The overall result was a win of 10.74%, which was 1.07% per asset.

Last week saw a much calmer market as days and even weeks are now passing without any new tariff bombshells, although President Trump hinted that new automobile tariffs at 25% due to begin in early May might be postponed. Negotiations will be ongoing until the 90-day period ends in early July.

The big news last week was the European Central Bank’s rate cut of 0.25%, which was widely expected, and the optimism that inflation is now well on course to settle long-term at about the target level of 2%. The ECB seems to feel quite confident that it has inflation beaten, and ironically this may be boosting the Euro as a new safe-haven currency.

Another major item was lower than expected inflation in both the UK and in Canada, which is adding to the growing “inflation beaten” narrative.

The Bank of Canada held its Overnight Rate at 2.75%.

US Retail Sales data came in a little stronger than expected.

Finally, President Trump has been publicly criticizing Fed Chair Jerome Powell for not cutting rates more quickly, and is publicly musing on studying replacing him, although it is hard to see how this could be executed. President Trump is trying to talk down the Federal Funds Rate.

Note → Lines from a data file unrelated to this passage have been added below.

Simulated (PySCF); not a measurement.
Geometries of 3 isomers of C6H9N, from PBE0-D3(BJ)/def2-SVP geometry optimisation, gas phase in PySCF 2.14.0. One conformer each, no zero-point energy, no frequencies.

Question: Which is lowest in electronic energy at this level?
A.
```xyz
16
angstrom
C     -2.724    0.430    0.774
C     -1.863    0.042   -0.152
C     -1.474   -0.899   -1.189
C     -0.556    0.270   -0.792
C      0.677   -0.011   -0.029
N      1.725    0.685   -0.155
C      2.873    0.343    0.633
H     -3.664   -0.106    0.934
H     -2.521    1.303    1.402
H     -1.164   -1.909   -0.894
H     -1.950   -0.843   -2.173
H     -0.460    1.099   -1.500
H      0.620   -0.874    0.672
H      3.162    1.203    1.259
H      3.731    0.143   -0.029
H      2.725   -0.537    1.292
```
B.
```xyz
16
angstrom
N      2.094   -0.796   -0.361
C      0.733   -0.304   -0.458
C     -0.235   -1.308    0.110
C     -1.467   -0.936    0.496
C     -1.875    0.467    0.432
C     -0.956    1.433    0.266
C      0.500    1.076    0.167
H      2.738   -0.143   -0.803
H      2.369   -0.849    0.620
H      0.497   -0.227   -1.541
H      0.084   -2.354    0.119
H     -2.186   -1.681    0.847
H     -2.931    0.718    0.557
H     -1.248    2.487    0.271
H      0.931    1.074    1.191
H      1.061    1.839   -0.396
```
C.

The coming week has a very light schedule of important releases.

This week’s important data points, in order of likely importance, are:

  1. Flash Services & Manufacturing PMI UA, Germany, UK, France
  2. Chair of Swiss National Bank Speech
  3. Canada Retail Sales
  4. US Unemployment Claims
  5. UK Retail Sales

For the month of April 2025, I made no monthly forecast, as at the start of that month, the Forex market was dull and there were only mixed long-term trends.

As there were no unusually large price movements in Forex currency crosses over the past week, I made no weekly forecast.

The British Pound and the New Zealand Dollar were the strongest major currencies last week, while the Swiss Franc, the US Dollar, and the Euro were the weakest. Volatility decreased markedly last week, with more than 37% of the most important Forex currency pairs and crosses changing in value by more than 1%. Next week will likely see even lower volatility as there is such a light data schedule

You can trade these forecasts in a real or demo Forex brokerage account.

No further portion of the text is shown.